Browserbase Sessions Skill

Manage persistent cloud browser sessions via Browserbase. This skill creates browser sessions that preserve authentication (cookies, local storage) across interactions, automatically solve CAPTCHAs, and record sessions for later review.

Agent Checklist (Be Proactive)

If BROWSERBASE_API_KEY or BROWSERBASE_PROJECT_ID is missing, ask the user for them (and tell them where to find them). Do not run Browserbase commands until both are configured.
If commands fail due to missing Python deps (ImportError for browserbase / playwright), run:
- python3 {baseDir}/scripts/browserbase_manager.py install
- Then retry the original command.
Ask the user what they want to persist and how they want to organize it:
- Workspace per app/site (isolation): github, slack, stripe
- Workspace per task/project (multi-site workflow): invoice-run, lead-gen, expense-recon
Workspaces persist:
- Login state via Browserbase Contexts (cookies + storage)
- Open tabs (URL + title snapshot) so you can restore where you left off
Prefer workspace commands (create-workspace, start-workspace, resume-workspace, stop-workspace) over raw session commands when the user wants the browser to stay open across chat turns.
Prefer direct interaction commands (list-tabs, new-tab, switch-tab, close-tab, click, type, press, wait-for, go-back, go-forward, reload, read-page) before falling back to execute-js.
If a workspace/session has a pending_handoff, check it first before doing anything else:
- python3 {baseDir}/scripts/browserbase_manager.py handoff --action check --workspace <ws>
- If not done, resend suggested_user_message and stop.
Whenever a browser is opened (start-workspace, resume-workspace, or create-session), immediately share the human remote-control link:
- Prefer human_handoff.share_url from command output.
- Prefer human_handoff.share_text / human_handoff.share_markdown when replying to the user.
- Fallback to human_control_url.
- If missing, run live-url and share its human_handoff.share_url.
When you need the user to perform a manual step (SSO/MFA/captcha/consent screens), use a handoff with a completion check:
- Set: python3 {baseDir}/scripts/browserbase_manager.py handoff --action set --workspace <ws> --instructions "<what to do>" --url-contains "<post-step url fragment>" (or --selector/--text/--cookie-name/...)
- Verify later: python3 {baseDir}/scripts/browserbase_manager.py handoff --action check --workspace <ws> (or --action wait)
When closing, use stop-workspace (not terminate-session) so tabs are snapshotted and auth state is persisted.

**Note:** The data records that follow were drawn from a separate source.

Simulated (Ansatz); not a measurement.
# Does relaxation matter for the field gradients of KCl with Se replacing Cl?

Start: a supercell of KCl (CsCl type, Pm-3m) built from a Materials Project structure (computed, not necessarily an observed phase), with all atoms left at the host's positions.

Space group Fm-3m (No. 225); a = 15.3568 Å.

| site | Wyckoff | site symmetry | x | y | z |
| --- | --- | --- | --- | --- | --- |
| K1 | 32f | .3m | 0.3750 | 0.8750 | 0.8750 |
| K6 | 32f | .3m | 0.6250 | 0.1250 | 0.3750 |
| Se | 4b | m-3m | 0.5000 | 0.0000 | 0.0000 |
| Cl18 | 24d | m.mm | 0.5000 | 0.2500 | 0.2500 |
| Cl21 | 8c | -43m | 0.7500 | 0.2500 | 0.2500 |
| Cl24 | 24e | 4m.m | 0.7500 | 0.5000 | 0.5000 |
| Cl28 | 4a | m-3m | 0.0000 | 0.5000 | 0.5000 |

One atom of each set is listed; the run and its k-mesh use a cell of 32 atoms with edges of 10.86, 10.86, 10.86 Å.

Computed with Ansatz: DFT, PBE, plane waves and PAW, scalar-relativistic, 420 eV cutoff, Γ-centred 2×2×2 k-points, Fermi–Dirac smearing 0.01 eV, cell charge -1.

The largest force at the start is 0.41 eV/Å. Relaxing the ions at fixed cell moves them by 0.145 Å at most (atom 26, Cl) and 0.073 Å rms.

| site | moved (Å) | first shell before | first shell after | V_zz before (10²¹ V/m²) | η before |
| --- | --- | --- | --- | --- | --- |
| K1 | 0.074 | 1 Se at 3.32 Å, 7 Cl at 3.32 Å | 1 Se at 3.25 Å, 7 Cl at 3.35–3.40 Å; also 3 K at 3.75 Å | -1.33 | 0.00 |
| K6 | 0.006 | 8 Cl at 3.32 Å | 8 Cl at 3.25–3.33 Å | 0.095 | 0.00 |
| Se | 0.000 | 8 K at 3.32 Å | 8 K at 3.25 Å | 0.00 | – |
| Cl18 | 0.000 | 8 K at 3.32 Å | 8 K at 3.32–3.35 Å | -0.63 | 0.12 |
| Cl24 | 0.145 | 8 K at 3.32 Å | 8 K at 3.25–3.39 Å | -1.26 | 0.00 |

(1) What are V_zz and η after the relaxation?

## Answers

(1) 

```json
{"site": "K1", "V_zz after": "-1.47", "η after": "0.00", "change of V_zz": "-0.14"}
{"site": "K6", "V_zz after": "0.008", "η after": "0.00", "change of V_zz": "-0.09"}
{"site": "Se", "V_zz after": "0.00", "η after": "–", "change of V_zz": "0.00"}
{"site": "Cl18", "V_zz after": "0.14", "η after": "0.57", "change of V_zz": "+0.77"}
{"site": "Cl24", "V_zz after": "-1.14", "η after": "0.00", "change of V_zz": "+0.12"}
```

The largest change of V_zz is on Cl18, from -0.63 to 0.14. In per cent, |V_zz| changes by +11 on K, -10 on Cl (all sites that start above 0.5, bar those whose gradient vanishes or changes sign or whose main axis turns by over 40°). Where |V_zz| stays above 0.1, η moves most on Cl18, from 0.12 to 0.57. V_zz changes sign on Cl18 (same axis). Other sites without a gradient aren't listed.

Prompt-Optimized Response Patterns

Use short, consistent responses so users always know next actions.

When credentials are missing:

I need your Browserbase credentials before I can open a browser.
Please provide:
1) BROWSERBASE_API_KEY
2) BROWSERBASE_PROJECT_ID

When browser is opened (session/workspace):

Browser is ready.
<human_handoff.share_text>
I can keep working while you browse.

When resuming an existing workspace:

Reconnected to your existing workspace.
<human_handoff.share_text>

When a human step is required (SSO/MFA/consent screens):

I need you to do one step in the live browser:
1) <exact steps>

Open: <human_handoff.share_url>
Stop when you reach: <a specific completion state (URL contains / selector visible)>.
I’ll detect it and continue automatically. If I don’t, reply “done” and I’ll re-check.

When live URL is temporarily unavailable:

The remote-control URL is temporarily unavailable. I’ll retry now.

First-Time Setup

Step 1 — Get your Browserbase credentials

Sign up at browserbase.com if you haven't already.
Go to Settings → API Keys and copy your API key (starts with bb_live_).
Go to Settings → Project and copy your Project ID (a UUID).

If you have the API key but aren’t sure which Project ID to use, you can list projects:

export BROWSERBASE_API_KEY="bb_live_your_key_here"
python3 {baseDir}/scripts/browserbase_manager.py list-projects

Step 2 — Install dependencies

Install Python deps and Playwright Chromium (recommended):

python3 {baseDir}/scripts/browserbase_manager.py install

Manual alternative (pip/uv):

cd {baseDir}/scripts && pip install -r requirements.txt
python3 -m playwright install chromium

Step 3 — Set environment variables

export BROWSERBASE_API_KEY="bb_live_your_key_here"
export BROWSERBASE_PROJECT_ID="your-project-uuid-here"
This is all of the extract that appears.